Note: The above examples are simplified to show a basic setup. The vkWrite*DescriptorsEXT functions can be used to write multiple descriptors to a heap at once.
Heaps are bound per heap type using vkCmdBindResourceHeapEXT, so if you use a resource heap and a sampler heap, you need to issue two binding calls:
// Bind the resource heap (buffers and images)
VkBindHeapInfoEXT bind_heap_info_res{
.sType = VK_STRUCTURE_TYPE_BIND_HEAP_INFO_EXT,
.heapRange{
.address = descriptor_heap_resources->get_device_address(),
.size = descriptor_heap_resources->get_size()},
.reservedRangeOffset = descriptor_heap_resources->get_size() - descriptor_heap_properties.minResourceHeapReservedRange,
.reservedRangeSize = descriptor_heap_properties.minResourceHeapReservedRange,
};
vkCmdBindResourceHeapEXT(draw_cmd_buffer, &bind_heap_info_res);
// Bind the sampler heap
VkBindHeapInfoEXT bind_heap_info_samplers{
.sType = VK_STRUCTURE_TYPE_BIND_HEAP_INFO_EXT,
.heapRange{
.address = descriptor_heap_samplers->get_device_address(),
.size = descriptor_heap_samplers->get_size()},
.reservedRangeOffset = descriptor_heap_samplers->get_size() - descriptor_heap_properties.minSamplerHeapReservedRange,
.reservedRangeSize = descriptor_heap_properties.minSamplerHeapReservedRange};
vkCmdBindSamplerHeapEXT(draw_cmd_buffer, &bind_heap_info_samplers);
...
// All draw calls will source from heaps (until non-heap bindings are issued)
vkCmdDrawIndexed(draw_cmd_buffer, cube->vertex_indices, 2, 0, 0, 0);Note: One important difference, compared to other buffers, is the reserved range (e.g. reservedRangeOffset and reservedRangeSize). Implementations, to varying degrees, need additional space for some descriptor-related operations. This space must not be used by the application, so we need to both allocate it and mark those regions as reserved. For this sample, we put the reserved range after the space where we have copied the descriptors.

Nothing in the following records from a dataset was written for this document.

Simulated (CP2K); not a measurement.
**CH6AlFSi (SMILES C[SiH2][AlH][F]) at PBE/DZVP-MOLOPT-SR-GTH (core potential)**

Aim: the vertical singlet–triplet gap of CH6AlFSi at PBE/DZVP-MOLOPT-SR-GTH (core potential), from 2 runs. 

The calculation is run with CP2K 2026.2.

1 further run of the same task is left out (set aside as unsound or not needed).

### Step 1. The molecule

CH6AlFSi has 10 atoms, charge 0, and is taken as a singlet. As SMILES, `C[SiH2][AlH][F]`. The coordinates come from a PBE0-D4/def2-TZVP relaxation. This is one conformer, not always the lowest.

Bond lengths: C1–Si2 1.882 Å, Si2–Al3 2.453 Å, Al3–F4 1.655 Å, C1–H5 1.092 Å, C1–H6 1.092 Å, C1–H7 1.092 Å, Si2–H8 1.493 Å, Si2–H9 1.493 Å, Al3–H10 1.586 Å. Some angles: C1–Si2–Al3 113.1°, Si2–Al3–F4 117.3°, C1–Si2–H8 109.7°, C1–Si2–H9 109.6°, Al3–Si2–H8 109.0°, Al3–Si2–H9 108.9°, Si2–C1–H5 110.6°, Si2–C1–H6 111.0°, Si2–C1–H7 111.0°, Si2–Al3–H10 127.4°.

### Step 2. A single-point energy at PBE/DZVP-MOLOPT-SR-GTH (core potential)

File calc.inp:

This extension also adds a more direct way to push state data to the command buffer. With no need for pipeline layouts, this is now much simpler and is done via a single call to vkCmdPushDataEXT:
PushData push_data{ ... };
VkPushDataInfoEXT push_data_info{
.sType = VK_STRUCTURE_TYPE_PUSH_DATA_INFO_EXT,
.data = {.address = &push_data, .size = sizeof(PushData)}};
vkCmdPushDataEXT(draw_cmd_buffer, &push_data_info);The extension lets us access descriptors in shaders in two different ways:
VkDescriptorSetAndBindingMappingEXT can be used to simplify porting existing codebases to descriptor heaps. By using this, existing shaders can be used without having to modify them. The syntax for binding descriptors, regardless of shading language, stays the same.
// Vertex shader
layout (set = 0, binding = 0) uniform UBO {
mat4 projection;
mat4 view;
mat4 model;
} ubo[2];
// Fragment shader
layout (set = 1, binding = 0) uniform texture2D textureImage[2];
layout (set = 2, binding = 0) uniform sampler textureSampler[2];The app then defines how the heaps are mapped to those bindings:
std::array<VkDescriptorSetAndBindingMappingEXT, 3> set_binding_mappings{};
// Maps "layout (set = 0, binding = 0) uniform UBO"
set_binding_mappings[0] = {
.sType = VK_STRUCTURE_TYPE_DESCRIPTOR_SET_AND_BINDING_MAPPING_EXT,
.descriptorSet = 0,
.firstBinding = 0,
.bindingCount = 1,
.resourceMask = VK_SPIRV_RESOURCE_TYPE_UNIFORM_BUFFER_BIT_EXT,
.source = VK_DESCRIPTOR_MAPPING_SOURCE_HEAP_WITH_CONSTANT_OFFSET_EXT,
.sourceData = {
.constantOffset = {
.heapArrayStride = static_cast<uint32_t>(buffer_descriptor_size)}}};
// Maps "layout (set = 1, binding = 0) uniform texture2D"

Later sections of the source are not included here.